[Request] Alternative parameterization for negative binomial distributions?

Question

[Request] Alternative parameterization for negative binomial distributions?

diaorch opened this issue 5 months ago · comments

Currently, the struct NegativeBinomial uses the parameters r and p, as in the interpretation of negative binomial distribution as the distribution of the number of failures in a sequence of Bernoulli trials with probability of success p that continue until r successes occur.

Another way to describe a negative binomial distribution is through the mean and the size/dispersion parameters. This is worth implementing especially given that a lot of the statistical questions center around the mean of the distribution.

r and p can be calculated from the mean and the dispersion parameter.

Perhaps the alternative parameterization of negative binomial distributions can be a useful addition to the crate's functionality?

Orion Yeung · Answer 1 · Thu Feb 29 2024 23:28:33 GMT+0800 (China Standard Time)

I expect that you'd want this at initialization, but I don't have the background to know when else a different parametrization would be useful. Can you help me understand such a scenario?

diaorch · Answer 2 · Tue Apr 02 2024 03:35:29 GMT+0800 (China Standard Time)

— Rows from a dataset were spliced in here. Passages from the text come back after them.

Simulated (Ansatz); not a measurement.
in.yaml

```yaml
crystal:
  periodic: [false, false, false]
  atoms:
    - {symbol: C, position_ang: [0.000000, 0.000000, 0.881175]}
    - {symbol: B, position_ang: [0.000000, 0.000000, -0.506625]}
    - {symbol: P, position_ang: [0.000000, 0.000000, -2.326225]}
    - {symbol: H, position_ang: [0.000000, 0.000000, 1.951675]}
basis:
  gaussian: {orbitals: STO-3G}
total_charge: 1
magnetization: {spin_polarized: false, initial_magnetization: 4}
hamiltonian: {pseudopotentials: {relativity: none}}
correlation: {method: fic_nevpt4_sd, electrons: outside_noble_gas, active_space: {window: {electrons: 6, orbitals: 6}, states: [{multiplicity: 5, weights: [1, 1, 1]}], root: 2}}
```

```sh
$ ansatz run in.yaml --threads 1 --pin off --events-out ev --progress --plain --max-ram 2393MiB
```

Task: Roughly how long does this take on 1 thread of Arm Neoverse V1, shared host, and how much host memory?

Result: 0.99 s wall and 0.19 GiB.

Thank you for getting back to me!

Here's a quick summary of what parameterizations we are discussing: the current parameterization of negative binomial distribution as implemented uses r and p, which have specific meanings in terms of Bernoulli trials. The alternative parameterization I am interested in uses mean and dispersion as parameters, which is described in more detail in the last two paragraphs of "Alternative formulation" of negative binomial distribution on Wikipedia page. Also, I appreciate the warning in the current documentation to note carefully the meaning of the parameters.

The mean-and-dispersion is more widely used in regression analysis, because the explanatory variables can be linked to the mean, similar to linear regression. This is also, in my opinion, more intuitive when it comes to interpreting the effects of explanatory variables on the negative binomial counts. (Personally, I don't think I have seen negative binomial regression done with the r-and-p parameterization.) In my work, having the mean in parameterization also helps me compare a negative binomial distribution with a Poisson distribution of the same mean, since I can more quickly evaluate the dispersion level in the negative binomial distribution. I would also imagine that the mean-and-dispersion parameterization is more useful outside of a frequentist statistics context.

The parameters, or statistics like means and variances, can be derived using the current parameterization. In my own codes, I just wrote a separate struct that "wraps" the calls to the statrs::distribution::NegativeBinomial but with calculations to convert the r-and-p parameterization to the mean-and-dispersion parameterization. I imagine that something similar can be done natively within statsrs, which will make the use of negative binomial distribution more consistent, and it shouldn't break anything. I also understand that it may not be a priority, since conversion on the user end, such as the one I have done, is reasonably doable.

tessob · Answer 3 · Tue Apr 02 2024 14:52:20 GMT+0800 (China Standard Time)

This "Alternative Parameterization" usually called the "Method of moments estimator". This parameterization exists for many distributions, so in my opinion it is rather a trait.

Orion Yeung · Answer 4 · Fri Apr 05 2024 02:00:31 GMT+0800 (China Standard Time)

Hmm, were it a trait, how would you define that, i.e. what methods and generics would go with it?

tessob · Answer 5 · Fri Apr 05 2024 16:09:13 GMT+0800 (China Standard Time)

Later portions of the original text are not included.